Mr. Scribner, who has served in the General Assembly for 15 years, said Connecticut’s elected officials should focus on reducing spending instead of sending $55 rebate checks to taxpayers, as Mr. Malloy has proposed, since the state has the highest per capita debt in the country.

He said some of that borrowing was done to help resolve at projected $3.6 billion budget deficit that existed when Mr. Malloy took office in January 2010.

“I don’t hold this governor solely responsible for it,” said Mr. Scribner, who serves on the Finance, Revenue and Bonding Committee. “I don’t hold the General Assembly responsible for it. This didn’t occur during any single term.”

He said he also opposed former Gov. John Rowland’s (R-Middlebury) decision in the late 1990’s to send rebate checks when the state had a surplus.

Critics have said governors send the rebate checks to boost their approval ratings.

However, Associated Press has reported that Benjamin Barnes - the secretary of the Office of Policy & Management, the governor’s budget office – projected that the rebate checks would generate 1,100 additional jobs.

“Instead of thinking of ways to better use our surplus, we should reduce our obligations,” Mr. Scribner said.

On a related topic, the legislator, who represents Brookfield and parts of Danbury and Bethel, said he has praised Mr. Malloy for trying to increase employment, but that his First Five and Next Five programs are ill-conceived.

The state has provided up to $300 million in incentives for the Maine-based Jackson Labs for construction of a bio-sciences facility at the site of the University of Connecticut Health Center in Farmington.

Mr. Scribner in return, Jackson Labs, which was earlier “spurned” while trying to negotiate a similar deal with the state of Florida, will create 300 additional jobs.

“That’s one million per job,” he said. “I can’t support that.”

However, Mr. Malloy has told the Connecticut Hearst newspapers that the project will create and eco-center that will have a multiplier effect through the creation of professional and service jobs in that area. He noted that public money was used to help establish the Research Triangle in North Carolina’s Raleigh-Durham metro area.

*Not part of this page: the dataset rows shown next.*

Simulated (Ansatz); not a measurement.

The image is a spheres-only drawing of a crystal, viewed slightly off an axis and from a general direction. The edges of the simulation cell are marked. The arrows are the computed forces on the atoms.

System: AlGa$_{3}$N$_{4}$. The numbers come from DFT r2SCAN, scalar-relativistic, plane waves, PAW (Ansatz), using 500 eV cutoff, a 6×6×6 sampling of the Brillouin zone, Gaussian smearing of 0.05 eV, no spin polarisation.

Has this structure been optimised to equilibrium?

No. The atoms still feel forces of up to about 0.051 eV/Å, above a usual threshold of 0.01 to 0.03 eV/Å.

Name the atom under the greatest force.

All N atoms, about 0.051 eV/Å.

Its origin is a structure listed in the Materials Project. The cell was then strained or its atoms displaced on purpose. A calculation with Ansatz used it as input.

University of California Economics Professor Enrico Moretti has stated that over time each brain hub position generates five additional jobs, two of which are either physicians or attorneys, who typically earn well into six figures.

“I don’t think it’s the government’s role to create jobs,” Mr. Scribner said.

He said, instead, Connecticut, which has fewer jobs now than it had in 1989, should lower costs on businesses.

Mr. Scribner said 80 percent of the businesses contacted in one survey indicated that they would set up operations in Connecticut because of the high taxes. He said another survey ranked the state 43rd out of 50 in economic competitiveness.

On another subject, Mr. Scribner said he had voted a day earlier against an increase in the state’s minimum wage from the current $8.60 to $10.10 starting in Jan. 2017 because it would eliminate some jobs.

“A lot of statistics show that many of the businesses that pay that minimum wage will not be able to absorb it,” he said.

Regarding transportation, Mr. Scribner said legislators have erred in taking money out of accounts designed to repair roads and bridges and placed it into the general fund, a practice that he has sought to end.

He also said he opposes reinstituting the highway tolls that were removed nearly 30 years ago under then-Gov. William O’Neill (D-East Hampton).

Mr. Scribner, the ranking Republican House member of the Transportation Committee, said that might deter some customers from traveling, for example, to the Danbury Fair Mall and to Costco and BJ’s Wholesale Club in Brookfield, and it also could result in less federal highway funding to the state.